There is a question: “What are the words you don’t have yet?” Each time I examine the things I do not have the words for I am reminded of the hard fact that language is political. English was forced into my tongue and is inherently anti- everything that I am. The words in the English language used to describe my identities do not describe me. The words used in English to describe my identities are not designed to help others see my personhood. These words exist to describe what types of violence are okay to do to me. How do I describe my experiences in a language that was forced on my ancestors ? A language that was never intended for me to express myself? I’m not too focused on grammar and “correct” English these days. My communication and articulation is not about respectability and showing off my grasp of the English language. I just don’t have the energy for that anymore.
The more I learn and unlearn, the more I learn past what I think I know-the more inarticulate I feel. Part of that is my inner critic, part of that is my inner supremacist. Got me out here silencing my own self.
Here is the questionnaire:
- What are the words you do not have yet? [Or, “for what do you not have words, yet?”]

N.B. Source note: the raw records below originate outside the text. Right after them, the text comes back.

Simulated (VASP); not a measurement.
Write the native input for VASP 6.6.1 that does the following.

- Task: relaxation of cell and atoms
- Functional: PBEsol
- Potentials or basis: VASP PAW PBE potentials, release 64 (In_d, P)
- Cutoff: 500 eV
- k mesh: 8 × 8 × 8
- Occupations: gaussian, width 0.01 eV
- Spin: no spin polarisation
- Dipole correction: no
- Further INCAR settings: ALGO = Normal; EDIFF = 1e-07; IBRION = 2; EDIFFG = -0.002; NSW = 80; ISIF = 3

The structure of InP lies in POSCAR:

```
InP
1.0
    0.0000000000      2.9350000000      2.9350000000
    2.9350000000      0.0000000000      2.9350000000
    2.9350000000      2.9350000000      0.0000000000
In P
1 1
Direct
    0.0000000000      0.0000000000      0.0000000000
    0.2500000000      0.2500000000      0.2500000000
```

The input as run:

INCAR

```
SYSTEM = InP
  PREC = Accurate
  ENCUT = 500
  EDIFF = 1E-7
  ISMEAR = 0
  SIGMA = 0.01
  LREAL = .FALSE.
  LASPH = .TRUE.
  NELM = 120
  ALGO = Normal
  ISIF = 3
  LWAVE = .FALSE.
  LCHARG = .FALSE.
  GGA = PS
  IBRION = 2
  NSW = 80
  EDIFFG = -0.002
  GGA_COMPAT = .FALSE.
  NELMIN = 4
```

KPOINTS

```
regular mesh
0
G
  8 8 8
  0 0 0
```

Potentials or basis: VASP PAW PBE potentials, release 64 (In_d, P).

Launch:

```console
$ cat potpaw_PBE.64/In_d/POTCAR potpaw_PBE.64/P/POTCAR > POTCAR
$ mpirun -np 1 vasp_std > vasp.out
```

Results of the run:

- What do you need to say? [List as many things as necessary]
- What are the tyrannies you swallow day by day and attempt to make your own, until you will sicken and die of them, still in silence? [List as many as necessary today. Then write a new list tomorrow. And the day after. ]
- If we have been socialized to respect fear more than our own need for language, ask yourself: “What’s the worst that could happen to me if I tell this truth?” [So, answer this today. And everyday.]